Can being a road warrior or a frequent flyer be a call to participate in the Year of Mercy in a unique way? Can all of those hours spent waiting in airport terminals–or dashing through them to catch a tight connection–really be a call to holiness?

A special report at the Vatican website caught my eye today: Airports need extra care from chaplains offers a recap document of the recent meeting of the XVI World Seminar for Catholic Civil Aviation Chaplains and Members of the airport Chaplaincies in Rome. In the report, the Chaplains and Chaplaincies summed up the nature of their meeting:

The words of the Pope during a private audience reminded us that the airport, for various reasons, can be considered a city next to the big metropolises. Here we meet different types of people: children, youth, adults and seniors. It is also a reality in which you are faced up with insecurity, poverty, migration: situations that the Magisterium of the Church deals with along with national and international authorities.

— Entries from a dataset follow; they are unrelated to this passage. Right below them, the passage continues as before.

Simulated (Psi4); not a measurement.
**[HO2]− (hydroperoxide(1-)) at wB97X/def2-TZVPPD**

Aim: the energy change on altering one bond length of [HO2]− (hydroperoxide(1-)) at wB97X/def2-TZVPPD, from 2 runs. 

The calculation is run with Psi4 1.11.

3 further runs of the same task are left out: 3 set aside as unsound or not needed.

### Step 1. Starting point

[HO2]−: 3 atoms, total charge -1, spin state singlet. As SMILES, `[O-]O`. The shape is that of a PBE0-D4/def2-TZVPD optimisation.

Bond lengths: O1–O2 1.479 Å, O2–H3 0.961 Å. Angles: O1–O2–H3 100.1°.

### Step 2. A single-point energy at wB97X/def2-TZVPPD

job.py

This seminar has opened for us new perspectives urging us to look mercifully to the people we meet in airports and with whom we share our entire days. During these days we formulated some questions about the life of our chaplaincies. In particular, we asked ourselves how to live pastorally in our airport chaplaincies the Holy Year of Mercy proclaimed by Pope Francis. We reaffirmed the importance of living this year with attention to God’s compassion, so that everybody can take advantage of it.

Additionally, they offered five conclusions that are well worth the brief time it will take you to read them. I decided–as one who flew 79,000 miles last year and spent 36 days on a road trip–to take their five conclusions and offer a few of my own. I encourage you to read their points as you consider mine, as my reflections here are simply my own quick takeaways from the very pastoral conclusions offered by the Chaplains.

  1. Frequent travel puts me into contact with a wide variety of people, many of whom are in need of love and care. It’s very easy when I’m traveling to put my head down, slide my headphones on, and focus on getting things done. On many occasions, when I’ve come out of my cocoon, I’ve met people who were greatly in need of a listening ear and a word of prayer. Like the Chaplains who desire to provide human and spiritual assistance, I can do the same by simply caring, paying attention, letting down my guard, and seeing the face of Christ in those I encounter along my path.
  2. The Chaplains dwell on the airport chapel as a place of mission and compassion. They conclude, “Here we show the concern of the Church, especially in human situations touched by suffering and confusion.” For those who meet me, especially when I share that I’m a Catholic writer, I am a missionary. What I share about my Church verbally matters, as does the way that I show non-verbal care and compassion.
  3. Airport chapels are special places. When I travel, I go out of my way to find and visit them. Today, I’m praying about other ways that I can find and support chaplains and chapels. Could I offer some books from my library for travelers to enjoy? Could I donate some of the “CareNote” I wrote recently? Is there some way that I might help my own home airport open a chapel?

As Proverbs 16:9 says, “The human heart plans the way, but the LORD directs the steps.” Perhaps the greatest change I can make as a traveler who desires to be a minister of mercy is simply to align my journeys more completely with God’s plan, instead of Lisa’s.

A question for you: Do you consider travel to be a prayerful experience or a potential missionary activity?